Stakeholders have expressed worries over the Federal Government’s failure to put the plight of host communities into consideration in the implementation of the Nigeria’s Energy Transition (ETF) plans.

They are also concerned whether Nigeria would meet the 2060 target to end the use of crude oil in respect to the FG’s commitment to ETP vis a vis the challenges bedevilling the nation’s cashless policy.

Speaking at a one-day community workshop on Energy Transition in Nigeria’s oil rich communities for Delta State held at DSC 2, Permanent Camp Conference Hall, Udu, near Warri, weekend, the stakeholders bemoaned the badly-implemented ongoing cashless policy and naira redesigned that have put the common man on edge would greatly impact the oil-bearing communities and their ways of life.

The workshop was organised by Extractive360 in partnership with Spaces for Change and support from a Ghana-based Africa Centre for Energy Policy (ACEP), expressed concerns over federal government failure to put the plight of the host communities into consideration in the implementation of the Nigeria’s Energy Transition plans.
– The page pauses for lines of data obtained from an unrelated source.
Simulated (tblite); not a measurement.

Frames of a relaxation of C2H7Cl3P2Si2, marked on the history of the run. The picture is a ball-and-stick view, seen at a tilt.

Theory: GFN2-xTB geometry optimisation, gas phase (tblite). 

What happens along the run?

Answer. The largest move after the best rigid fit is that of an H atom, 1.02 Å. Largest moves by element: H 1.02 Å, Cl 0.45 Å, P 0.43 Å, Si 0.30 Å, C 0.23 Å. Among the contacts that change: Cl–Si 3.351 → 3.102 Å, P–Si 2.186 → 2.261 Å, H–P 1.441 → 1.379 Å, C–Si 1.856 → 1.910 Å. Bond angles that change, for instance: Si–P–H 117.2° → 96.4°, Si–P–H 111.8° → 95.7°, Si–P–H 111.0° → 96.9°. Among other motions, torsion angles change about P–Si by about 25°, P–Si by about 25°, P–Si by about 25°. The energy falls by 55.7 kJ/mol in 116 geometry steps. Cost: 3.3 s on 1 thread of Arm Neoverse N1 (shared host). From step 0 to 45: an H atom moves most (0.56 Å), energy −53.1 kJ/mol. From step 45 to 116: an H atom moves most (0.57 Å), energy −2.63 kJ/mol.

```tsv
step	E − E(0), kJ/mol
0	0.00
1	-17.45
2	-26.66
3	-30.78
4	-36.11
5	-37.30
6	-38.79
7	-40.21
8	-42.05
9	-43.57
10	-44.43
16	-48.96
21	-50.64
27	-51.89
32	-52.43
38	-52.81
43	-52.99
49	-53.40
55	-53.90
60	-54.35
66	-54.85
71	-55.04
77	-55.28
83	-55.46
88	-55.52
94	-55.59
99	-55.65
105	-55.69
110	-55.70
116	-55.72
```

Executive Director of Extractive360 (e-360), Juliet Ukanwosu, said that the workshop was tailored to create awareness about the new reality in the global energy space and how it can affect oil-producing communities in Delta State.

Ukanwosu, who was represented by Dr Mercy Makpor, Senior Research Officer at E-360, said that the event was a significant one meant to sensitize participants about the global energy transition campaign, how it relates to Nigeria’s Energy Transition plans and how it will impact on host communities and present ways of life.

She noted that the Niger Delta, where the nation’s oil wealth is being exploited from over the years, has been left with devastating effects, from environmental degradation to air and water pollutions.

“It is needless to state that many communities have lost their farmlands and rivers, which is their primary means of livelihood as a result of oil exploration. Everyone here today knows of these negative effects. I’m sure everyone has a unique story to tell.

“While, we are yet seeking justice for this age-long environmental injustice in the Niger Delta, the new reality is the move from crude oil to renewable energy sources.

“What this means is that the world is moving away from the use of oil to more environmentally friendly energy sources such as wind, water, and solar.

“This is a global move following the Paris Agreement; it is not about Nigeria alone. Countries have committed to different dates when they intend to stop the use of crude oil.

“This means that very soon, no one will be buying Nigeria’s oil. Nigeria itself has committed to end the use of crude oil by the year 2060.

“The question now is, when this target is met, what happens to the people of the Niger Delta?

“The people in Delta State whose environments have been devastated?

“What alternative livelihoods can they have? What new jobs can they engage in? How well did Nigeria do to include the opinions of communities in the Energy Transition Plan (ETP)? What plans are there for environmental clean-up?” Juliet Ukanwosu asked rhetorically.

Addressing journalists on the sidelines of the event, representative of Spaces for Change, Chetachi Louis Odeh, said that about four nongovernmental organizations collaborated to carry out the research on the Energy Transition Plan (ETP) and had made recommendations to the Federal Government.

“We discovered that the national transition plan was silent on the perspective of the oil rich communities where oil extraction has been going on for decades and that was what brought about our going into the communities to hear from the communities where the oil is taken out from to know their interest and concerns.

“Transiting to a greener energy or another source of energy is a very beautiful idea, but we are saying that if that is going to be done, the communities where extraction have gone on for decades shouldn’t be left the way the oil companies left them.

“A lot of things have happened to their environment and nobody is saying how the environment will be taken back to their former position before the extraction.

“We are transiting to another source of energy then what are the alternatives put in place before the community members? How are they going to survive, how are they going to move on? They have depended so much on fossil fuel, on extraction of crude oil, if you then remove it from them, how’re they going to cope ?

“These, and more are our concerns towards the national plan and we have to move into the communities to get their perspective,” Odeh noted.